JOANNA'S FOOD: family cooking, from scratch, every day

Saturday, March 03, 2007


It's a bit late in the season to be writing about making marmalade, because you'd be lucky to find any Seville oranges at all now (although there were still a few around last week). However, I had a spectacular disaster in January, and have only just now got round to starting again. And it has turned out to be the best marmalade I've ever made, so I'm writing down what I did in the hope that I'll be able to do it again next year!

January's disaster nearly burnt the house down - I put 4.5 kilos of Seville oranges into my biggest pan, covered them with water and put them on to boil. The idea was to bring them to the boil, put the lid on the pan, and cook the oranges slowly in a very low oven all day, so that I could finish the marmalade in the evening when I came back from a visit to Bath. Unfortunately, I forgot the second part, drove to Reading, caught the train, arrived an hour later, drove to Rosie and Stephen's, and had finished lunch when I suddenly remembered the oranges on the top of the stove. I rang Amy, who lives two villages away and who has a key to the house, and she nobly went out to the rescue (it was the day of the big storm which blew over several of our trees). By the time she got there, there was an inch of black stuff at the bottom of the pan. It took nearly a week of soaking then scrubbing to get the pan back to normal!

This time I boiled 2 kg of Seville oranges in 2 litres of water; they bubbled away for about an hour, and towards the end of the cooking time I topped up the water (from the kettle, so as not to slow down the process). I left this to cool overnight.

Next day, I scooped out the oranges and drained them in a colander over the pan, and pulled them in half. I scraped the flesh (there's not much in a Seville) and pips, which I added to the liquid. I boiled this up for about five minutes. Meanwhile, I sliced the orange skins in the Magimix, which gave a pleasing variety - some huge slices, some tiny, and many in between.

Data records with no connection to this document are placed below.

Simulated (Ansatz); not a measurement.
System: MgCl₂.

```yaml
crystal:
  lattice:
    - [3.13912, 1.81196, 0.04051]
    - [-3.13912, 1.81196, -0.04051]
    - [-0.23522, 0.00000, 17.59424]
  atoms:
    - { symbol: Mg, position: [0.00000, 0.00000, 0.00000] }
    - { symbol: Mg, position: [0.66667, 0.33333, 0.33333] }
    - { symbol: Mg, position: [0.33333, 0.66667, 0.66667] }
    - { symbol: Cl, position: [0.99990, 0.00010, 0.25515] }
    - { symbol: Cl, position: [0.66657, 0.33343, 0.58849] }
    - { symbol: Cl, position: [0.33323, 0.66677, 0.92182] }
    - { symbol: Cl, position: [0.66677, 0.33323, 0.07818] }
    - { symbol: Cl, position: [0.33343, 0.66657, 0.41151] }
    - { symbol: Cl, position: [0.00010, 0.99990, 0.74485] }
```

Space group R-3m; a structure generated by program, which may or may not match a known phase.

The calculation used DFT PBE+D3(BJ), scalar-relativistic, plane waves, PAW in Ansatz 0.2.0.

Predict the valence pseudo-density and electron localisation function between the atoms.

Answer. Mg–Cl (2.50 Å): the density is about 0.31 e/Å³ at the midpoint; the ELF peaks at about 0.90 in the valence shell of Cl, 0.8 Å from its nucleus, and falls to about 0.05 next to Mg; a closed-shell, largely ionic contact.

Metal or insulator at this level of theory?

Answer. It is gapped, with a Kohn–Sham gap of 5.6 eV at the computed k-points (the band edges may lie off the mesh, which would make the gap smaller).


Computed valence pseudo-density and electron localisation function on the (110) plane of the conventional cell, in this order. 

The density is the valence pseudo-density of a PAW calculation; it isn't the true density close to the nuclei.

Then I strained the liquid, and added 3kg of sugar (the special sort for marmalade-making, although ordinary sugar works just as well, because of all the pectin in the pips). When it was dissolved (over a low heat), I added the peel, brought the mixture up to a boil, and then boiled it hard for not quite 10 minutes, until it had been at the "jam" setting on my sugar thermometer for a couple of minutes.

I left it to cool for about 10 minutes before bottling it, which allowed the foam to subside completely.

Perfect set, not too hard, but not runny, either.